Re: [PATCH 2/7] t: introduce tests for unexpected object types
- Date: Sun, 07 Apr 2019 23:00:19 +0200
- From: Ævar Arnfjörð Bjarmason <avarab@xxxxxxxxx>
- Subject: Re: [PATCH 2/7] t: introduce tests for unexpected object types
On Fri, Apr 05 2019, Jeff King wrote:
> On Fri, Apr 05, 2019 at 08:42:29PM +0200, SZEDER Gábor wrote:
>> > > Don't run git commands upstream of a pipe, because the pipe hides
>> > > their exit code. This applies to several other tests below as well.
>> > I disagree with that rule here. We're not testing "cat-file" in any
>> > meaningful way, but just getting some stock output from a known-good
>> > commit.
>> It makes auditing harder and sets bad example.
> I disagree that it's a bad example. Just because a reader might not
> realize that it is sometimes OK and sometimes not, does not make it bad
> to do so in the OK case. It means the reader needs to understand the
> rule in order to correctly apply it.
FWIW I thought the rule was something to the effect of "we're hacking on
git, any change might segfault in some unexpected test, let's make sure
that fails right away", hence the blanket rule in t/README against "!
git <cmd>" in favor of "test_must_fail git <cmd>", and "don't feed the
output of a git command to a pipe" documented right after that.
> I am sympathetic to the auditing issue, though.

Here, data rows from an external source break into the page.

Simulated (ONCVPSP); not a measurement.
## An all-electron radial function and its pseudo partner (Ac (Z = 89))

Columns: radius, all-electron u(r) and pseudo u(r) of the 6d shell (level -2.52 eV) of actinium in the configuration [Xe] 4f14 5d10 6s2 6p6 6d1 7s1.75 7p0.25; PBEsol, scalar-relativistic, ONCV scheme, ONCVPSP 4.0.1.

> I dunno. In this case it is not too bad to do:
> git cat-file commit $commit >good-commit &&
> perl ... <good-commit >broken-commit
> but I am not sure I am on board with a blanket rule of "git must never
> be on the left-hand side of a pipe".
>> > > Wouldn't a 'sed' one-liner suffice, so we won't have yet another perl
>> > > dependency?
>> > Heh, this was actually the subject of much discussion before the patches
>> > hit the list. If you can write such a one-liner that is both readable
>> > and portable, please share it. I got disgusted with sed and suggested
>> > this perl.
>> Hm, so the trivial s/// with '\n' in the replacement part is not
>> portable, then? Oh, well.
> I don't think it is, but I could be wrong. POSIX does say that "\n"
> matches a newline in the pattern space, but nothing about it on the RHS
> of a substitution. I have a vague feeling of running into problems in
> the past, but I could just be misremembering.
> We also tried matching /^tree/ and using "a\" to append a line, but it
> was both hard to read and hit portability issues with bsd sed.